Friday, October 12, 2007

Congressional resolution on the Armenian genocide

The Bush administration is worried about the reaction that a congressional committee resolution that states a simple fact-- that the massacre of Armenians by Ottoman Turks between 1915 and 1917 was a 'genocide,' will cause in Turkey.

The Turks of course claim that these events, which happened before nearly anyone alive today was born, were simply a matter of inter-ethnic fighting.

First, let's dispense with that fiction. The Ottomans, who felt threatened by Christian Armenians because they were well aware that the colonial powers, France and England, planned to divide up the spoils of their empire if the side Turkey was on lost World War I (which they eventually did) wanted to get rid of their non-muslim population from an area in the eastern part of the empire. So following the orders of the so-called 'three Pashas' (leaders in the Ottoman government) Turkish troops and irregulars embarked on a campaign to systematically eradicate the Armenian population. Mehmet Talat Pasha, who held the position of Grand Vizier of the Ottoman Empire, is known to have issued the order,

"Kill every Armenian man, woman, and child without concern".

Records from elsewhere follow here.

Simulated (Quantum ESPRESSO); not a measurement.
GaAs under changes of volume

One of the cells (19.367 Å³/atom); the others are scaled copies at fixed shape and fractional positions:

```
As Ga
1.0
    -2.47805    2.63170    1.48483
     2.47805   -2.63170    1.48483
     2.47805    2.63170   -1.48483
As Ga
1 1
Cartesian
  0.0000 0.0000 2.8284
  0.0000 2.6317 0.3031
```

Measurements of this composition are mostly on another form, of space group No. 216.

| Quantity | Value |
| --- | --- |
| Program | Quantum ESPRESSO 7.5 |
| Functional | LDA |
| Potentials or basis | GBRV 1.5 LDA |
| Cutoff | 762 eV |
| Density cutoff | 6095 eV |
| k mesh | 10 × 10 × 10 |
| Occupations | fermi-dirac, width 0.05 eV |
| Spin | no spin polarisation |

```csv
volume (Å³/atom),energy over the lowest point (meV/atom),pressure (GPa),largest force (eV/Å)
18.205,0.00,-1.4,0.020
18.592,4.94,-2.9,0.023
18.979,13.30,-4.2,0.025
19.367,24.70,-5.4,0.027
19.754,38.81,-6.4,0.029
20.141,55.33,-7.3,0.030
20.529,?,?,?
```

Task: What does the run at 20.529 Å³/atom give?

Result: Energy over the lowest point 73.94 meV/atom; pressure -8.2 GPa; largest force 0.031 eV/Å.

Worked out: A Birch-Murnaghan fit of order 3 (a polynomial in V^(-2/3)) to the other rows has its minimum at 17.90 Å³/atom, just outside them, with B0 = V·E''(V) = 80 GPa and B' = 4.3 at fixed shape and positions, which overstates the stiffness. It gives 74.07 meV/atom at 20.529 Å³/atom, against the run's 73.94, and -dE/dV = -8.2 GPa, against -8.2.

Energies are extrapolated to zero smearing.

On the orders of Mehmet Talat Pasha and others, Armenians were simply butchered by armed soldiers in their villages, the villages themselves were burned to the ground and those who managed to flee were pursued and mercilessly slaughtered when caught. Some were temporarily spared and let go in remote regions of the desert to die a slow death of starvation. Thousands of others avoided the soldiers but had to flee across the border into Russia where some survived but others froze to death, starved to death or were killed by local gangs of marauders-- not surprising at that, as the Christian Armenians have always been about as 'welcome' among their various Muslim neighbors as a cat in the dog pound. In fact, in many ways the Armenian genocide provided a blueprint for Hitler's Holocaust against those he considered undesirable-- primarily Jews, a generation later.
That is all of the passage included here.